Naturally trendy?

This post has provoked various responses, both here and on other Internet sites. Some of these responses have been very valuable, but I believe that some of these are based on a misunderstanding. For instance, some seem to think that I am claiming that there is no auto correlation in the temperature record! For those who have this impression, I would urge to please read my post more carefully, because it is not my message. The same comments goes for those who think that I’m arguing that the temperature is iid, as this is definitely not what I say. It is extremely important to be able to understand the message before one can make a sensible response.

I will try to make a summary of my arguments and the same time address some of the comments. Planetary temperatures are governed by physics, and it is crucial that any hypotheses regarding their behaviour are both physically as well as statistically consistent. This does not mean that I’m dismissing statistics as a tool. Setting up such statistical tests is often a very delicate exercise, and I do question whether the ones in this case provide a credible answer.

Some of the response to my post on other Internet sites seem to completely dismiss the physics. Temperature increases involve changes in energy (temperature is a measure for the bulk kinetic energy of the moleclues), thus the first law of thermodynamics must come into consideration. ARIMA models are not based on physics, but GCMs are.

When ARIMA-type models are calibrated on empirical data to provide a null-distribution which is used to test the same data, then the design of the test is likely to be seriously flawed. To re-iterate, since the question is whether the observed trend is significant or not, we cannot derive a null-distribution using statistical models trained on the same data that contain the trend we want to assess. Hence, the use of GCMs, which both incorporates the physics, as well as not being prone to circular logic is the appropriate choice.

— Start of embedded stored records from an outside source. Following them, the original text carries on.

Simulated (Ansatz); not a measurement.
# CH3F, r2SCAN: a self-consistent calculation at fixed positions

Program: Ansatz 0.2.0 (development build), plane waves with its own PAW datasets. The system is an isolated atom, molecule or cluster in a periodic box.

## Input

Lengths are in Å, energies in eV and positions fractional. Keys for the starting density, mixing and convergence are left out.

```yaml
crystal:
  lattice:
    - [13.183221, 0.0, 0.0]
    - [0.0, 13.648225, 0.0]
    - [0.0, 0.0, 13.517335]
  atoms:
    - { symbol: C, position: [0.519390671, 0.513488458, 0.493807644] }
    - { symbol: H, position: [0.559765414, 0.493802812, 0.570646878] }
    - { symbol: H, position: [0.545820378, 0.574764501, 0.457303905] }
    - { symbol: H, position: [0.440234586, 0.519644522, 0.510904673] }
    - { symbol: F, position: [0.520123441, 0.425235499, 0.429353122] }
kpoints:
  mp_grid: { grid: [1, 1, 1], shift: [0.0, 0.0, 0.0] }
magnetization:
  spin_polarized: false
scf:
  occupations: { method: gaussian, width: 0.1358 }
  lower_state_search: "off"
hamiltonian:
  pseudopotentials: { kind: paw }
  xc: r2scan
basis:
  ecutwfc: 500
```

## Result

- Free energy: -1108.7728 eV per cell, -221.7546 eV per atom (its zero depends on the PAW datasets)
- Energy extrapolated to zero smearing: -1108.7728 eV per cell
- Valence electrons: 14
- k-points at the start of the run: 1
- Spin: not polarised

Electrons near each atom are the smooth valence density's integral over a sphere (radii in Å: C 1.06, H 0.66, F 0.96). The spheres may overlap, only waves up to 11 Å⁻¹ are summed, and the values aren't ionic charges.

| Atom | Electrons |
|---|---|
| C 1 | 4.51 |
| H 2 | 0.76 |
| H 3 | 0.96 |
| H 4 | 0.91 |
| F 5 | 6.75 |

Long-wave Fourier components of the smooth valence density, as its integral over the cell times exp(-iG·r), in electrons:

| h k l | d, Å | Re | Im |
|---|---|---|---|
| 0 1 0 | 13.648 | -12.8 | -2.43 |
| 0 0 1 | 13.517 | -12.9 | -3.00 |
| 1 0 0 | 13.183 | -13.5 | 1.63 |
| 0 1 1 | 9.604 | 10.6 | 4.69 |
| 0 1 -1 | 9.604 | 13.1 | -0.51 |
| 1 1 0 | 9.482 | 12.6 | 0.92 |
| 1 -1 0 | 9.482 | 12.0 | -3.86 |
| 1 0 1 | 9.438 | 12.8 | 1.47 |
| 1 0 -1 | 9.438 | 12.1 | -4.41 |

There seems to be a mix-up between ‘random walk’ and temperatures. Random walk typically concerns the displacement of a molecule, whereas the temperature is a measure of the average kinetic energy of the molecules. The molecules are free to move away, but the mean energy of the molecules is conserved, unless there is a source (first law of thermodynamics). [Of course, if the average temperature is increased, this affects the random walk as the molecules move faster (higher speed).]